LOS ANGELES: “Star Wars” producer Kathleen Kennedy on Sunday accepted a lifetime achievement award from the organizers of the Oscars and said she hoped it would open the door for new voices in the movie industry who “might bring the world back to its senses.”
Honored with her producer husband Frank Marshall, Kennedy was the first woman to receive the Academy of Motion Picture Arts and Sciences’ annual Irving. G. Thalberg award.
In 2012, Kennedy became president of LucasFilm, reviving the sci-fi saga and producing multi-billion dollar movies “Star Wars: The Force Awakens” and “Star Wars: The Last Jedi” that have made her one of the most powerful executives in Hollywood.
“I am very proud to be the first woman to accept this award. But I am also not the first to deserve it and I am 100 percent sure I am not the last,” Kennedy said to wild applause at a gala dinner attended by studio executives and many of Hollywood’s biggest actors and directors.
Kennedy and Marshall co-founded Amblin Entertainment with director Steven Spielberg in 1981 and produced of blockbusters including “Raiders of the Lost Ark,” “Jurassic Park” and “E.T.: The Extra Terrestrial.”
Kennedy said recent efforts to improve diversity in Hollywood and give women better roles in front of and behind the camera must be embraced.
“It is my hope that with the inclusion of these powerful new voices, we might just bring the world back to its senses and maybe, just maybe, shatter a few glass ceilings along the way,” Kennedy said.
Veteran actress Cicely Tyson, who turns 94 in December, was presented with an honorary Oscar for lifetime achievement, along with Argentinian musician Lalo Schifrin, the composer of scores for “Dirty Harry” and “Mission: Impossible,” and publicist Marvin Levy, who has worked with Spielberg for more than 40 years.

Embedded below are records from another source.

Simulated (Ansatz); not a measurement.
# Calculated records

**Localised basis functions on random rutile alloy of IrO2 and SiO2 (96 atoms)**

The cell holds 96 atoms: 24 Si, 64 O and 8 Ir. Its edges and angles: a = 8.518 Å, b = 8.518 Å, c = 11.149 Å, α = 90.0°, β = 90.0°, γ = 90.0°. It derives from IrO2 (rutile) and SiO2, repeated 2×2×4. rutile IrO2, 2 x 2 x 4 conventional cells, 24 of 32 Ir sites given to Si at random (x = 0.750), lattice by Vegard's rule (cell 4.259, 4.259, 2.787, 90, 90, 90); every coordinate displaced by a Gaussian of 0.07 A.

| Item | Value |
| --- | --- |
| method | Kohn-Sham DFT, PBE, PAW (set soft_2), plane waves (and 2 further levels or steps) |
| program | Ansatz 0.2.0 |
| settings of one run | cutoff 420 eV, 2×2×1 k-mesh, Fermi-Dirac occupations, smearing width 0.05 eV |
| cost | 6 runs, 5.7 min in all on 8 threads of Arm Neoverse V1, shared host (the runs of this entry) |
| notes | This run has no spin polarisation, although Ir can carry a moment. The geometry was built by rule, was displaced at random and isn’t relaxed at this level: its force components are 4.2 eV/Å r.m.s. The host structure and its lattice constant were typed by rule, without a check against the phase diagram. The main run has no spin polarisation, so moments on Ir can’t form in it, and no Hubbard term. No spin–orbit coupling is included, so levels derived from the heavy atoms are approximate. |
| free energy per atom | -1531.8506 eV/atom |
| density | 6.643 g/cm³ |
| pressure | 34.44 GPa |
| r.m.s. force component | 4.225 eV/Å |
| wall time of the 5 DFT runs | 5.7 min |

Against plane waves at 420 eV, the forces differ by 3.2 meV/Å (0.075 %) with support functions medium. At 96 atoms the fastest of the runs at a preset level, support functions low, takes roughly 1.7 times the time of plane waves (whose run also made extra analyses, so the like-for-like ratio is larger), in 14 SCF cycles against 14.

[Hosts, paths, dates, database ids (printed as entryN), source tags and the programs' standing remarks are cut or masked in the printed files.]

New York-born Tyson, who has appeared in numerous films, television shows and stage plays, was praised by record producer Quincy Jones for her “grace, dignity and class” and for focusing on roles that highlight the struggles of African-Americans.
Filmmaker Tyler Perry noted that Tyson began her career in 1950 “when black people weren’t allowed to come in through front doors.”
She became known for playing strong black women in TV series such as “Roots” in the 1970s, the 1972 movie “Sounder” and more recently “The Help.” “She is a queen to us,” Perry said.